Searching for an authentic basis for realistic optimism

Economic growth has always been driven by emerging nations.
As the sun once set on the British Empire, it is now, in its unstoppable path from east to west to far east, now going down on the the good ole days of the good ole USA. The time of our manifest destiny expansion is winding down.

Now we have, instead of the good ole days for which we older Americans yearn, the good new days, which our children and grandchildren will inhabit, while we take on more passive, though hopefully wiser, roles. Our golden age of adaptation is begun. We need to adjust our goals and practices to accommodate the great moving mandala of opportunity.

Can we meet the challenge of our age, or will we atrophy into welfare statism while crying prescription-drug-laden tears into our beer?
The times they are a changin’. We must rise with our acquired storehouse of knowledge (one if by land) and wisdom (two if by sea). Here’s the first principle for our next phase of development: 
Necessity is the Mother of Innovation.

Our great growth phase is over. Merryn Somerset Webb, in a valiant search for the occluded silver lining, grapples with this inconvenient truth in her article in yesterday’s Financial Times.

She passes along a statistical observation which she had gleaned from James Anderson, which  points out that the rate of global growth peaked in the mid-70s at 5%. “Since then,” notes Ms. Webb, “it has been around a respectable 3 per cent.”

It seems to me that this “rate of global growth” slowing coincides with  the big-picture decline of our own overall economic growth. It is a natural development that, we now find, has landed us in the present predicament, not unlike the “stagflation” of that late 1970s malaise.

But our present malady is surely more severe, and much deeper in its effects upon our comfortable existence.

And its root cause is this: the torch of economic dynamism is now being passed to a new set of runners. The new movers and shakers of capitalistic endeavor of our era have, in this round, a little more state-controlled coordination than in previous thrusts. Like it or not, this is the way things happen in a planetary development fueled upon fewer resources than we humans had before. The Hegelian dialect is surely demonstrable here in the great scheme of things. Capitalism and Statism are merging, as we speak, to produce something entirely new–something that is intrinsically more restrictive than the old models, and yet somehow, necessary. It is the way progress happens in the 21st century.

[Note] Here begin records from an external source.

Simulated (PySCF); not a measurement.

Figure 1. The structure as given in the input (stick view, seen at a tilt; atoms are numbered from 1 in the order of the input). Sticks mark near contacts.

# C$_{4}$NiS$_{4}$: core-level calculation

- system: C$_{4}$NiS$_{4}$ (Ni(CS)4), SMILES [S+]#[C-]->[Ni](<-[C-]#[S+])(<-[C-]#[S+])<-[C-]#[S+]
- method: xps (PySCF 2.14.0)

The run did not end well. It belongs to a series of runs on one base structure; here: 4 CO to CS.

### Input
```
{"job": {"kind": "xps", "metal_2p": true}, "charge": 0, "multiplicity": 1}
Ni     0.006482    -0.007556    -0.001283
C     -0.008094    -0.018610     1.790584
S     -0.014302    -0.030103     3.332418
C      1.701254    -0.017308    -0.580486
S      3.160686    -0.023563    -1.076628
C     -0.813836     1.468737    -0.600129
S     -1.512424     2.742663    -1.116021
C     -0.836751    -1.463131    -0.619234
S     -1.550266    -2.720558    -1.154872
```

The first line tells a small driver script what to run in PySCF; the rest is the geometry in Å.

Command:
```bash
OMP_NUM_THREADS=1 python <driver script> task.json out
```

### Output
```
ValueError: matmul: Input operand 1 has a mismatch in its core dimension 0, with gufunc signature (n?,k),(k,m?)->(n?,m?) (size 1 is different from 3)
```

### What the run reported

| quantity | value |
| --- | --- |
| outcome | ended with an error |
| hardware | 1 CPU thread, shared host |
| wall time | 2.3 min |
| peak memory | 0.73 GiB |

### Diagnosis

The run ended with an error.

Conservatives are not comfortable with this. I am, myself, a conservative, but also a realist. Good ole-fashioned competition, in the future, will require more exquisite channels of organization. And there’s no way we Americans, for instance, can perpetuate this prosperity thing without playing by the new rules. Those new regs, dictated not by us fat’n’happy yankee consumers but by the new kids (China) on the capitalist block require more correlation with government.

Read ’em and weep, free-market absolutists.
Nevertheless, there is hope yet for us entrepreneurs and wannabees. There is most assuredly a worldwide thrust of free enterprise, also by necessity, on the micro level. This is happening in China, and it can happen again here. Like the great irony of life itself, in order to think big, we must again learn to think small.

The new young-bucks in the global chemin de fer are now laying another BRICK in the superstructure of planetary wealth and development. Merryn Somerset Webb also mentions in her FT article the somewhat symbiotic interplay of  imitation and innovation by which economic  processes expand. These principles for efficiency and improvement mortar together the fundamental building materials: capital, education, and technology transfer.

All together they constitute a new  economic lattice-work that will surpass our obsolete edifices.

These inevitable changes will hit some of us pretty hard. But as the old gaming challenge goes: Put up or shutup. Or written another way: Quit y’ er whinin. Get used to it. Or stated yet another way:

Do or die.

While we have a dire need to renovate the way we comfort-seeking Americans do things, what we  really need now in the face of such challenges is optimism.

President Obama, among many hope-seeking others, supplies it. Yesterday he told auto workers: ” Don’t bet against the American worker. Don’t bet against the American people.” Jackie Calmes reports in her New York Times article that our President hopes to drive the now-subsidized automakers toward overhauling their operations and make necessary sacrifices.

Sacrifices? Yes.

In other words, change with the times.  Necessity is the mother of Innovation. We’ve got some Federal Reserve Notes to send in your direction, but you’ve got to make good use of them.

Is that possible? Is it possible that highly-institutionalized, multi-layered redundant American industry can figure this stuff out and make best use of both governmental loans and stockholder investments? Is it possible they (we) can emerge from this camel through the eye of a needle downsizing tribulation better equipped to prosper in future conditions?

Our life depends on it.

You carmakers–both owners and workers–better get busy doing the right things to make us leaner and stronger, not fat and happier.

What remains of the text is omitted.